There is a growing trend toward 'New Consumerism', which means that people are buying more conscientiously than ever before.
Skinny jeans became popular ten years ago. I’ll never forget the horror I felt, arriving back in Canada after a year in Brazil, to find people walking the streets of Toronto in pants that looked like something my (seriously untrendy) mother would wear. I told a friend, “You’ll never catch me dead in those.” A decade later, she still teases me about that comment, as skinny jeans have obviously become a wardrobe staple.
Since then, nothing terribly big or exciting has happened in the fashion world, according to retailer Urban Outfitters:
“Real changes in fashion which spur the public into spending money on a whole new look are few and far between. In mainstream terms, the last really big trend was skinny jeans… And we’re still wearing them” (The Independent).
It appears that people are less interested in buying clothes than they once were. While they’re spending more money than ever, those dollars are being directed elsewhere, typically more toward food and away from fashion, where retailers are reporting decreases in profit. Seasonal trends are increasingly removed from reality, as people don’t want to spend their money on updates that appear insignificant. The Independent reports:
“There is a world of difference between the ‘seasons’ that fashion editors talk about, with different styles offered up to four times a year, and the real world, where people put on layers and just don’t see the need for a new coat every October.”
Today’s consumers are reassessing their priorities and questioning what they really value. This fits into the growing trend of ‘New Consumerism,’ a term coined by research firm Euromonitor International to describe a widespread movement that prioritizes conscientious shopping over conspicuous consumerism. There are eight key trends that comprise New Consumerism:
1) The circular economy (where everything is use and nothing is wasted)
2) Frugal innovation (eliminating costly, unnecessary features from inventions)
3) Trading up and trading down (willingness to compromise in some areas to be able to splurge in others)
4) The sharing economy (connecting supply and demand, disrupting the traditional way of conducting business)
5) Experiential purchases over material ones
6) Buying time for oneself (an increase in outsourced tasks)
7) Reassessing one’s use of space (i.e. Do I really need to live in a large home?)

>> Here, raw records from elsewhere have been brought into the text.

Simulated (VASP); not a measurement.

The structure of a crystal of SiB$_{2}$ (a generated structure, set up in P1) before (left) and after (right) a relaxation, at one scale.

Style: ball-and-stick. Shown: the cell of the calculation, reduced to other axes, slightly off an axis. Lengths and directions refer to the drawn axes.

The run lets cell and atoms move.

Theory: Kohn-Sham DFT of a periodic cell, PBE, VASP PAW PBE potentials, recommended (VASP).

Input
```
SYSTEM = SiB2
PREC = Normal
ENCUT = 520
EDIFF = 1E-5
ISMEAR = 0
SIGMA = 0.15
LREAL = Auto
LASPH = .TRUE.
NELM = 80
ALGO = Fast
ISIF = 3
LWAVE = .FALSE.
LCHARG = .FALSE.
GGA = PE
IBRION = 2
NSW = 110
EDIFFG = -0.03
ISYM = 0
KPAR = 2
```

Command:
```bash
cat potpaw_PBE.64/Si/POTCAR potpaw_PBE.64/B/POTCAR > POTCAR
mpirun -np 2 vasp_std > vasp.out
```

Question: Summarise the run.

8) The ‘gig’ economy (characterized by short-term work contracts and freelancing, as well as the ability to move around)
In the fashion world, writes Business of Fashion, New Consumerism has translated into demand for increased transparency, authentic brand values, sustainable production processes, an embrace of the sharing economy, and unique retail experiences, among other things.
Matters look hopeful, in other words. It seems that people are seeing through the evils of the fast fashion industry, realizing it’s a waste of money to buy cheap, poorly-made clothes, and wanting something better for themselves and for the world. They’re more willing to make do with what they have, accessorize rather than replace, celebrate vintage looks, shop second-hand, and swap clothes around with friends.